A group of Kentucky coal miners have won unpaid wages owed to them by Quest Energy, a subsidiary of American Resources Corporation (ARC), after they occupied the railroad tracks outside their mine to prevent coal shipments.
Miners had not been paid since December 27. Since then, they had worked every day for about two weeks, some putting in 17-hour shifts. Miners said the company owed about 50 of them $2,000 to $3,000 each. Meanwhile, some miners have been officially laid off by the company.
The blockade began last Monday afternoon when the company had planned on hauling coal from a mine in Pike County. Two miners initially blocked the tracks and stopped the train from carrying 120 coal-filled cars.
By nightfall, more miners joined the blockade, along with their wives. Local families have supported the miners, offering them firewood, coffee, and other supplies.
“We just want to be paid, that’s it,” miner Dylan Davidson told the Lexington He ra ld-Leader. “ We don’t want to block this train, but it comes to a point that we have to. You go three weeks without a payday, you gonna let that train go through here so they can put the money in their pocket and just say to heck with us? No, they can’t do that.”
Without their wages, miners and their families have suffered serious hardship. Some have had their electricity cut off, others are delinquent on their rent. Others cannot even afford a $50 fee for children to play on their school’s basketball team.
On Wednesday, a company representative from Quest Energy arrived with some 30 employees who were still working to force the miners off the tracks, but the miners refused to back down until their demands were met.
Davidson said, “They went back and said, ‘Just pay them guys and get them the hell off the track.’”
The miners were then paid by the company for all the back pay, overtime, vacation days, and were given an advance on their next paycheck.
According to the company, the miners who had not been officially laid off would not be fired or retaliated against. This assurance from the company, however, should not be taken at face value, giving the long history of frame-ups and blacklisting in the coal fields.
Quest Energy miners were following the courageous example of the Blackjewel miners, who blockaded coal shipments out of the Cloverlick Mine #1 last July when the company, which had just declared bankruptcy, refused to pay out wages and benefits.
The stand taken by the Appalachian coal miners recalls the proud tradition of class struggle in the region, site of some of the most famous labor battles in American history. Cloverlick Mine #1 is located in Harlan County, Kentucky, site of the famous Harlan County War in 1931 and 1932.
Quest’s parent company ARC is still refusing to pay miners in Hazard, Kentucky, located 55 miles to the south of the Cloverlick Mine. Seventy-five miners at the site were laid off before Christmas and still have yet to receive their final paychecks. Twenty-four maintenance workers and security guards have also not been paid since mid-December. The company has only paid a portion of the back money to miners, who have been denied their wages, health care, pension benefits, and child support payments.

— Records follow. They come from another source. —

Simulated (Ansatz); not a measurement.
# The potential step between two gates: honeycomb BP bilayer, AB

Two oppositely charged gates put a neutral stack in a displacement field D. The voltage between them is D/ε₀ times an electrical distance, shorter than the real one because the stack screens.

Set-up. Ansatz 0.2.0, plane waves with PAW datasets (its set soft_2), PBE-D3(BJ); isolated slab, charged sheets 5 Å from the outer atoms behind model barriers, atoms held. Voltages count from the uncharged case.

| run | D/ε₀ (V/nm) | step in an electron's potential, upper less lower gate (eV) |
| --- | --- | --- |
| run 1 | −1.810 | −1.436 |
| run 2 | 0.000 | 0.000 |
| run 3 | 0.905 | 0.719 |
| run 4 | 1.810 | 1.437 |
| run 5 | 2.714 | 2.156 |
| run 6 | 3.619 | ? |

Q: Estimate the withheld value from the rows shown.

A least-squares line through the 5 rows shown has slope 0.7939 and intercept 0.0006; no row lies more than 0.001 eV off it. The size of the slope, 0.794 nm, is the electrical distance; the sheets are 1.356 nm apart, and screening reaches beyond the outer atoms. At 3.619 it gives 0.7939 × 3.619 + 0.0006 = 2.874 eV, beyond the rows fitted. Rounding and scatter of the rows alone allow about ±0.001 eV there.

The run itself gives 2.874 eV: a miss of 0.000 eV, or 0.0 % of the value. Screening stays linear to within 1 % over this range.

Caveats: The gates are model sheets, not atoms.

ARC/Quest bought both mines from Cambrian Coal during its bankruptcy in 2019. The Herald-Leader obtained records from the state of Kentucky that show neither ARC nor Quest Energy purchased a bond to cover one month of wages, in violation of state law.
Even before the sale, federal regulators had blocked ARC from being issued new mining permits because of 36 outstanding violations by the company. This did not, however, obstruct the sale.
Newly elected state governor Andy Beshear, a Democrat, previously the state attorney general, had promised during his campaign to enforce the bond requirement if elected governor. When asked last week about the non-payment of wages at ARC, Beshear was evasive, refusing to say if ARC or its subsidiaries had posted the bond.
In a subsequent statement to the Herald-Leader, Beshear, trying to save face, declared that he had asked “the Labor Cabinet…to not only determine the back wages due to employees, but also whether the employer is in compliance with Kentucky’s performance bond law.”
In fact, it has been public knowledge since a report by the Herald Leader last August, based on public records, that every coal company in the state has been in violation of the bond law for the past five years.
Such abusive and outright illegal practices would not be possible without the treacherous role of the United Mine Workers (UMW), which has collaborated for decades to push through concessions and the destroy tens of thousands of jobs. The UMW has remained silent on the attack upon the Blackjewel and ARC miners, who organized themselves spontaneously to oppose wage theft.
The loss of the majority of coal industry jobs in the region has also produced plummeting membership in the UMW, which no longer is active in any mine throughout the entire state of Kentucky. However, the union retains assets of nearly $170 million and union president Cecil Roberts makes over $211,000 per year. This demonstrates that the UMW has social and economic interests separate from and opposed to those of the miners.
The union’s main focus in the recent period has been to lobby Congress to bail out the near-bankrupt UMW pension fund. While paying on average just $700 a month to the nearly 100,000 retired coal miners or their widows, the fund has become a major source of income for UMW President Cycle Roberts and the rest of UMW bureaucracy.
The pension fund was expected to run out of funds by 2022, but the Murray Energy bankruptcy late last year means the fund will now run out sometime this year. Murray is the last major UMW-organized coal operation and it is seeking permission from the bankruptcy court to stop making payments into the fund.
Senate Majority Leader Mitch McConnell, Republican from Kentucky, allowed a bill to proceed that would allow $750 million to be deposited into the UMW pension plan each year for the next 10 years. The money will be taken from a fund supposedly being used to clean up the environmental damage at abandoned mines—jeopardizing the health and safety of the communities where the retirees themselves live.